Then Pee Wee's Playhouse come around on the old boob tube. Then his Big Adventure. I was smitten. He was brilliant and so cute. I didn't want anyone to know so I told everyone I was Pee Wee's long lost sister, that would detour them from knowing I secretly wrote in all my folders, Mrs. Pee Wee Herman. However my big brother, the snoop, found out the truth and told everyone which I rebuttled and said, "no I AM HIS LONG LOST SISTER, HE'S LYING!!!". To prove myself, while sitting in the gymnasium at the long fold out picnic tables for lunch, I came up with a plan. I announced that I was Pee Wee's sister and just so everyone knew I was clear on this I would get on the stage and do the Pee Wee dance. Then I removed myself from the table with my buddy Allisa and walked over to Mr. Meyers our principal, who stood like a prison guard along the wall next to the stage, and asked if it would be alright if I did a little performance. He thought that would be ok so I walked up the stairs to my place on the stage, of course after I walked over to our goofy janitor and whispered in his ear to borrow his shoes(which were not platforms but rather an adult sized Hush Puppy). Allisa stood in front of our seated class and began conducting the music.

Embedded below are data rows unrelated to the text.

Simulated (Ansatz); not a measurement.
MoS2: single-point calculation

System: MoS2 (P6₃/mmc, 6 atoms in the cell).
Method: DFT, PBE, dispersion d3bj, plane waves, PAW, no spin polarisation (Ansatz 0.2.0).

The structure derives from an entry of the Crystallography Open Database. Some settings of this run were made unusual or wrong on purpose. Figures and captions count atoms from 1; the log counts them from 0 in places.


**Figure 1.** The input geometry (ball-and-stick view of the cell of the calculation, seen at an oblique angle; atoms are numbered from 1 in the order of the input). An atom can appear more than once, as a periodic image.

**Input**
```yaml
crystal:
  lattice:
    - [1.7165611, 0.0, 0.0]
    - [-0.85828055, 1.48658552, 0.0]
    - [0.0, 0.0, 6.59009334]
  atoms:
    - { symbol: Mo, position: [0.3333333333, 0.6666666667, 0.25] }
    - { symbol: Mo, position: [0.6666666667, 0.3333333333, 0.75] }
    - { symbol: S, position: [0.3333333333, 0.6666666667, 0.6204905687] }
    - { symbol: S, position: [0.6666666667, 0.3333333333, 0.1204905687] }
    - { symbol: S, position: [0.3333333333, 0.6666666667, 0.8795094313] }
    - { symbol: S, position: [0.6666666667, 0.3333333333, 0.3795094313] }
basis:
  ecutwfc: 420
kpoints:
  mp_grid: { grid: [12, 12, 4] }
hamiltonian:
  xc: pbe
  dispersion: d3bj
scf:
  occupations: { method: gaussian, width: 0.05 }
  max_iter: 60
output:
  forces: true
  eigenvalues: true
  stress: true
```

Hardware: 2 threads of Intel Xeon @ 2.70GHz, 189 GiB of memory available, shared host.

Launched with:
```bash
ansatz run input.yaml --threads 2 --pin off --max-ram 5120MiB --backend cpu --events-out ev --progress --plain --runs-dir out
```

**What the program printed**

"Da dun dun na dun na na na....." the class bellowed out as I reinacted the entire bar scene from Pee Wee's Big Adventure. I even jumped off the stage at one point and climbed up on the picnic tables walking down them on my toes picking up milk cartons and lunch trays raising them up over my head then throwing them to the ground. "Tequilla!" everyone started cheering and slinging their arms around me having a hell of a time. The lunch bell rang it was time for recess. I employed my boyfriends as my body guards, all nine of them, because I knew recess was going to get a little hairy after a performance like that. Sure enough the whole class mustered up an army of immagination and as I walked toward the big glass doors leading to the playground I could see my entire class pushing to be the first at the door for when I exited. Waving whatevr object they wanted autographed into the air with pens and markers in their other hands. My boyfriends puffed up and made a circle around me, and we all walked through the door. There was screaming and shoving and and my boyfriend circle got knocked to and fro but they didn't break I was fully protected except for an occasional arm, squeezing through to grab at my clothing hair or person. I signed and signed my name over and over again, Winky Wee Herman, until I became exhausted in all of my fame and drama and collapsed to the ground. My fans screamed in horror as my boyfriends yelled, "back up... clear a path.", as they lifted me and carried me over to the log playground equiptment that sorta' resembled a ship with tire swings and chairs hanging all over it. I rested then we all went and played dimensions the game my friend Andi and I made up, and that was that... I was Pee Wee's long lost sister.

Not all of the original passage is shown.